Hence, the main objective of the firm remains to co-ordinate and motivate its members to
create products and services which are cheaper and acceptable to the customer. It does so
through a system of structured information-flows, which, in turn, are juxtaposed on the
hierarchy or an organisational structure.
Efforts to replace the capitalist firm with a more humane,
gentler, or more democratic institution like a co-operative or a self-managed firm or a
socialist enterprise have not succeeded. However, the capitalist firm itself has
transformed and redesigned itself to keep pace with changes in the macro-environment.
Strategy or the task of allocating (or re-allocating) resources in the firm has,
traditionally, been the responsibility of the entrepreneur. With the evolution of the
capital markets and the divorce between ownership and control, these tasks and decisions
came to be organised at the level of the top management, or what Alfred Chandler called
the general office. As the firm grew in size, and diversified into new businesses, this
team at the general office found it increasingly difficult to make strategic decisions
that would provide competitive advantage. This was because the increasing diversity
required knowledge and information that was specific to a business or industry.

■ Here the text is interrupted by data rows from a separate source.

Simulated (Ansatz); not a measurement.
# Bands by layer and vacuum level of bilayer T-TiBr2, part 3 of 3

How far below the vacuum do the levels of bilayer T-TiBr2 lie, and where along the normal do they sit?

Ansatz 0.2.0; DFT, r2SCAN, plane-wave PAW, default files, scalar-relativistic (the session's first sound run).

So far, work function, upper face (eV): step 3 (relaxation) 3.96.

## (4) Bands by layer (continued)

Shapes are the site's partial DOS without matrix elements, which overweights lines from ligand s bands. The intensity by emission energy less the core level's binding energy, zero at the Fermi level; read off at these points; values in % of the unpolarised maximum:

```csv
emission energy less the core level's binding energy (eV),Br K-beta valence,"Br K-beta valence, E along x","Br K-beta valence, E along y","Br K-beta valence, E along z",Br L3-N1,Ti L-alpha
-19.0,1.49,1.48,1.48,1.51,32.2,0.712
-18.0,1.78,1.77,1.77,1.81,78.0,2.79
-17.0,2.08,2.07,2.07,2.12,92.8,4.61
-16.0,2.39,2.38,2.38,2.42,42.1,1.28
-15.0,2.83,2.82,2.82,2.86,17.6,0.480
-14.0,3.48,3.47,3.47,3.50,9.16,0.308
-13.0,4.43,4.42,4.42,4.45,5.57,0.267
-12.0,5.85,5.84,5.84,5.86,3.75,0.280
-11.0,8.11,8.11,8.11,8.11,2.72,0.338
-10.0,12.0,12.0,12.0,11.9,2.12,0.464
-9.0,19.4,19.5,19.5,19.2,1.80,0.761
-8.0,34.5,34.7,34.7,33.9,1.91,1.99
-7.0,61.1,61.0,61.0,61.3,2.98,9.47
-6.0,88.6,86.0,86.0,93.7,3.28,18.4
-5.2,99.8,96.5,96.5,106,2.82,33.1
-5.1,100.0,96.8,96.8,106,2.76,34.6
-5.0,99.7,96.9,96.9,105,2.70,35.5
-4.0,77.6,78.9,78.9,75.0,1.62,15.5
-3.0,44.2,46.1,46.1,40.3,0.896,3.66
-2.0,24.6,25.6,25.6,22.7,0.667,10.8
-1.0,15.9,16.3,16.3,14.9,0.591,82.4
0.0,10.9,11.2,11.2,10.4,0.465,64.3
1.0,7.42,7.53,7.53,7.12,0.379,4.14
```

The result was the first major innovation in organisational
structure last century: the Multi-Divisional Firm, where the general office concerned
itself with the task of resource-allocation between businesses or divisions and
decentralised the task of business strategy to divisional heads. Over the years, several
innovations have tried to enhance the flexibility of organisations while retaining the
co-ordinating-centre. But the structure of the firm itself has not changed much beyond
Chandler's description of the M-form, despite the growth of larger and larger firms, with
multinational operations and increasing market and product diversity.
It is my belief that the capitalist firm is on the
threshold of a major transformation in its structure and design. This will have a profound
implication for the class of managerial decisions that are known as strategic decisions.
This millennium will see even more profound changes in the economy and the marketplace.
Several forces have come together to transform the way the economy and the flow of
products and services have been organised since the Industrial Revolution.
It is the advent of information and communications
technologies that is the main motor of this second great transformation. These will
transform not only older and traditional industries, but the very way in which all
companies organise their work and, even more significantly, the manner in which they
perceive production and consumption. The New Economy will, increasingly, be based on
services rather than products, on information resources rather than physical resources,
and on knowledge-rather than physical-assets. It will bring into existence new industries
that merely produce information and knowledge. The advent of infotech has profound
implications for all segments of the economy through the increasing integration of
markets, declining transaction-costs, the erosion of entry-barriers, the growth of
knowledge-based industries and firms, greater flexibility in creating and distributing
products and services, an increasing uncertainty even in traditional industries, and the
segmentation of a market hitherto held together by the dis-economies of fragmentation.
The strategic challenges for managers in this millennium
are different. Firstly, new technologies and changes in the market will make it possible
to segment customer groups and differentiate products and services on an unforeseen scale.
Secondly, since competitive advantage in such markets will result from bundling together
several services with the product, the need to integrate these within a company, or to
achieve them through alliances with other companies will become vital.
Declining transaction costs and the need to manage and leverage knowledge and information will
alter the scope and boundaries of firms. Market-pressures that could earlier be contained
through a divisional form will need the dispersal of strategic decision-centres within an
organisation. From a unidirectional flow of information, the new firm will be built around
a network. Obviously, the need for more co-ordination and managing linkages between
centres will be critical to the successful implementation of strategies.
In other words, responsibilities and the flow of strategic
information will need to be dispersed within an organisation. However, even this may not
be enough, and companies will have to create linkages with such knowledge centres in other
firms. The result will be the disaggregation of strategic tasks within large firms. The
21st Century firm will look like an aggregation of such disaggregated structures.
Delivering value to the customers will become increasingly dependent on linkages between
firms with permeable borders.
So far, successful firms have managed this disaggregation
through internal processes. Firms like Microsoft or, closer home, Infosys have managed
this through teams, task-oriented groups, and divisions. The role of the centre remains
limited to handling the firm's human resources, managing its relationship with capital
markets, and strengthening the role of self-managed teams.
As we move further into this millennium, the co-ordination
of activities across firms to formulate successful strategies will pose a special
challenge. Companies will have to learn to share the benefits from these linkages. Such
relations between firms will be mediated by financial markets. There will also be the need
for teams from 2 independent firms to forge linkages.
The corporate centre's task will no longer be the
formulation and implementation of strategy, but the orchestration of strategy-formulation
at different levels in its own organisation, and in the network structure within which
most firms will be embedded. It is the strength of these linkages, networks, or alliances
that will create the flexibility to cope with a rapidly-changing marketplace.